Lily’s Story is a satisfying look at one life as it crosses many eras—from 1840 to the 1920s.
Lily’s Story by Don Gutteridge is an intriguing account of one woman’s life that shows how her identity grows and changes from her rural beginnings through old age.
The book begins with Lily as a child at home in her parents’ cabin in Ontario in 1845. From there the story traces the highs and lows of her life, from her early adulthood, to marriage, raising children, all the way until she faces the end of her life. Gutteridge weaves in historical events both small (like the growth of communities and societies) and large (the Great War).
While Lily’s life and times are worlds away from today’s—a delight for historical fiction lovers—the novel features wholly relatable characters, especially Lily. Her ingenuity, joy, grief, and frustration resonate with the heart of human experience. Since the book traces her life over decades, the most gripping theme is how identity changes, grows and evolves—sometimes slowly and naturally, sometime more quickly and forcefully. The idea of finding out who we are and learning about the people who came before us pulls the narrative forward through all its seasons. The end has a sense of coming full circle—a satisfying wholeness that opens a resonating feeling rather than clipping off loose ends.

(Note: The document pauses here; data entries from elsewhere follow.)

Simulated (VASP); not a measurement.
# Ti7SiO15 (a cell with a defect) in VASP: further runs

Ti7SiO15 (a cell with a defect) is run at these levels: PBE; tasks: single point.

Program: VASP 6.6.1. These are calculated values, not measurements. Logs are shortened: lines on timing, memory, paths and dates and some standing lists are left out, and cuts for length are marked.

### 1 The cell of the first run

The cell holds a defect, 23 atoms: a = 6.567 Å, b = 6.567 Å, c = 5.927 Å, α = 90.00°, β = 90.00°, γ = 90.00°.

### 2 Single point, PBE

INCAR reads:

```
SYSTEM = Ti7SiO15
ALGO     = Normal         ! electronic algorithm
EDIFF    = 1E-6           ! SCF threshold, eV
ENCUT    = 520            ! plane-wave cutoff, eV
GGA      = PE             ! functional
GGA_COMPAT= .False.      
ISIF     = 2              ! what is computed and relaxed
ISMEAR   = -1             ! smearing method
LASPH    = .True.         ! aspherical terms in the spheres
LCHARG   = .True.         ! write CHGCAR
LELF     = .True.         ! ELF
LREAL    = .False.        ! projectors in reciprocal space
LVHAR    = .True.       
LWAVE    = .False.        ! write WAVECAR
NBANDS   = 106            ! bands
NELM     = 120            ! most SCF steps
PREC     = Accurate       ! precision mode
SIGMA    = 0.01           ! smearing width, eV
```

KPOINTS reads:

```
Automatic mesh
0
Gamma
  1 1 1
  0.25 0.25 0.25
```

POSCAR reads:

The novel contains some familiar, well-loved historical fiction elements of the pioneer lifestyle: from primitive births to difficult travel. But the heart is the network of family and friendships—and friends who are like family—necessary for life in all places and eras, but especially for the remote, high stakes prairie life.
Gutteridge favors simple language and often short sentences, giving the book an inviting plain-spokenness, with depth of insight and no pretension. This style takes root from the opening lines: “Something stirred in the darkness ahead. It made no sound, as yet. But it was present, and alive, or coming alive: she always knew. She did.” He also gives the characters distinct voices marked with colorful phrasing “I want that water hot enough to boil a baker’s bowlin’ balls.”
While the book as a whole is quite lengthy, it’s broken into two books, each divided one into several parts, then into fifty-nine total chapters. This structure keeps the plot and pace moving forward, and allows Gutteridge to transition from place to place and person to person without wasting words. The size and scope of the book will appeal to historical fiction fans who relish detail and development over fast pace and brevity.
Lily’s Story is a satisfying look at one life as it crosses many eras.